Courage Without Credentials
Ada Nestor | My Reflections from the Edge
As I work through the emotions of everything we have just witnessed, I keep asking myself why this loss cut so deeply. Beyond the obvious horror, something else rose to the surface. Charlie and I shared something I had never really put into words. We were both self-taught.
Neither of us had a diploma to hold up as proof of belonging. No framed degree on the wall, no formal credentials to lean on when stepping into the arena of ideas. And that mattered more than I realized.
For me, it often meant wrestling with imposter syndrome. The questions creep in: Who am I to challenge the so-called experts? Who am I to write, to speak, to take up space where others wave their certificates as authority?
Charlie showed me it could be done anyway. He stood firm without those papers, without those titles, and reminded the rest of us that conviction and courage can carry more weight than any credential.
That quiet realization shaped me more than I admitted at the time. It gave me permission to believe I could speak up without waiting for someone else to validate me. It pushed me to learn, to study, to sharpen myself not because a professor assigned it but because I was hungry for truth.
Today I write for a living and people read it. I co-host a radio show and people listen. That path did not open because I held the right certificate. It opened because I was willing to show up, to keep working, and to keep speaking.

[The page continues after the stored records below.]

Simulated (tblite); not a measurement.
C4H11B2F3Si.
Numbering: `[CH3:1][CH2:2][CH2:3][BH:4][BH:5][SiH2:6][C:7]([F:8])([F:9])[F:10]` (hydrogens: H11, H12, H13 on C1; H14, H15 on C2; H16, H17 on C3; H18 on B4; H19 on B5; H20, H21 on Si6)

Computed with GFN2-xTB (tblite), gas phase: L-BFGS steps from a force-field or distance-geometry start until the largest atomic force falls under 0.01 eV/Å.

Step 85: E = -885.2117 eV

The doubts never vanish. Those of us who are self-taught feel them in our bones. But doubt does not have to silence us. It can remind us that we are still fighting for something larger than ourselves.
Charlie lived that truth. And in his absence, the responsibility falls even heavier on the rest of us to carry it forward.
Because in the end, it is not the degrees or the papers that decide history. It is the courage to stand, to speak, and to keep going even when the world tells you that you do not belong.